Directed by Italian journeyman Massimo Dallamano, of the aforementioned A BLACK VEIL FOR LISA and the cinematographer on Sergio Leone's A FISTFUL OF DOLLARS (1964) and FOR A FEW DOLLARS MORE (1965), SOLANGE is very much a giallo, right down to its sordid story, and the haunting score by Ennio Morricone, with dreamy, wordless vocals by the ubiquitous Edda Dell'Orso. It's one of the great "schoolgirls in peril" slasher thrillers, a tangent of the giallo movement that began with Margheriti's THE YOUNG, THE EVIL AND THE SAVAGE, aka NAKED YOU DIE, and popularized by the likes of Narciso Ibanez Serrador's THE HOUSE THAT SCREAMED (1969), Sergio Martino's masterpiece TORSO (1973), and even Bob Clark's Canadian-made classic BLACK CHRISTMAS (1974), and Juan Piquer Simon's insane chainsaw massacre epic PIECES (1983). Even the schoolgirls-in-peril films had their own supernatural spinoffs, like Dario Argento's SUSPIRIA (1977) and PHENOMENA (1985). SOLANGE adheres to many tropes of its giallo contemporaries beyond its disturbing violence and its dark, bleak twist. Elizabeth is a murder witness haunted by a barely-glimpsed clue that's just one piece of a complicated puzzle. Rossini's wife Herta is introduced in somewhat of a misogynistic fashion as a shrewish and vaguely androgynous tight-ass, not unlike Mimsy Farmer's similarly blonde, angry, and cheated-on wife in Argento's FOUR FLIES ON GREY VELVET, with Herta only letting her tightly-bunned hair down after it's revealed that Elizabeth was a virgin and Rossini's escapades stopped at going down on her, which apparently is enough to forgive him and go full-on "Stand by Your Man." Additionally, a potential murder suspect in the school's priest Father Webber (Marco Mariani) and the possibility of the killer posing as a priest are two plot strands very much in line with the giallo's inherent distrust of religious and church figures, also a key element of DON'T TORTURE A DUCKLING, WHO SAW HER DIE? and Antonio Bido's THE BLOODSTAINED SHADOW (1978), to name a few.

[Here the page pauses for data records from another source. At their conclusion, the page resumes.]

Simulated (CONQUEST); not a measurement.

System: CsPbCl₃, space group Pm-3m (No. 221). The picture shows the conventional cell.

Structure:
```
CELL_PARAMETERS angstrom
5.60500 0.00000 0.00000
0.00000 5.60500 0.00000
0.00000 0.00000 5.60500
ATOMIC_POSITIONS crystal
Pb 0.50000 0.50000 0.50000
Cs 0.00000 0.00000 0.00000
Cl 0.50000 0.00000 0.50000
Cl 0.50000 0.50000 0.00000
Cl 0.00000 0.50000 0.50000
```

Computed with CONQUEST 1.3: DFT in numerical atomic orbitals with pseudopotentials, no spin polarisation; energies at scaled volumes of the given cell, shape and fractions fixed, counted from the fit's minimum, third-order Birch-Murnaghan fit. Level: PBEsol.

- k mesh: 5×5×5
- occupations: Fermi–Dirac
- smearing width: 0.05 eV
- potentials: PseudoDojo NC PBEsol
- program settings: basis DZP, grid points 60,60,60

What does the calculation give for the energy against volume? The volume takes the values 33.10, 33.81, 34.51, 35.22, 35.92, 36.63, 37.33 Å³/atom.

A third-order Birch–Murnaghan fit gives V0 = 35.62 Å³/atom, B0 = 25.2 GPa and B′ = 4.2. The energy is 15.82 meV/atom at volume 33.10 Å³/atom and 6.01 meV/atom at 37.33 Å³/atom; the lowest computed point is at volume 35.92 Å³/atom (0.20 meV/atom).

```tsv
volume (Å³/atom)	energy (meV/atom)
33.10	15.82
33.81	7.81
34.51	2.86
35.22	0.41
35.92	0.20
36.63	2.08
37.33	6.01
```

Photographed by Aristide Massaccesi, the Italian exploitation legend later known as "Joe D'Amato," WHAT HAVE YOU DONE TO SOLANGE? was released in the US by Newport in 1975 as the more lurid, drive-in-ready THE SCHOOL THAT COULDN'T SCREAM. SOLANGE was the first of a very loose trilogy of Dallamano schoolgirl outings that was followed in 1974 by the giallo/polizia hybrid WHAT HAVE THEY DONE TO YOUR DAUGHTERS?, with Claudio Cassinelli and Giovanna Ralli (released in the US in 1977 under its original title and later reissued as THE COED MURDERS), and in 1978 by ENIGMA ROSSO (released on US home video in 1985 as TRAUMA), starring Testi in a different role than he played in SOLANGE. Dallamano was set to direct ROSSO but only has a co-writing credit--it was ultimately helmed by Alberto Negrin after Dallamano's tragic death in a car accident in Rome in November 1976.  WHAT HAVE YOU DONE TO SOLANGE?'s cult has endured over the years for a variety of reasons--giallo superfans, hardcore krimi buffs, and the devoted horror-con fan base of the iconic Keaton, who doesn't appear until very late in the film but makes a powerful impression, starting with her memorable introduction--and was just released in a Criterion-level special edition from Arrow Video, complete with a booklet of essays, various interviews (including Baal, who really hates this movie), and a commentary track with film critics Kim Newman and Alan Jones. Firmly planted in the giallo but exhibiting a noticeable outside krimi influence, WHAT HAVE YOU DONE TO SOLANGE? is a bit of a slow-burner but is stylishly made, more emotionally-driven than most of its type, and with the devastating reveal of its still-controversial subject matter, it remains one of the most downbeat and heartbreaking of the entire Italian giallo movement.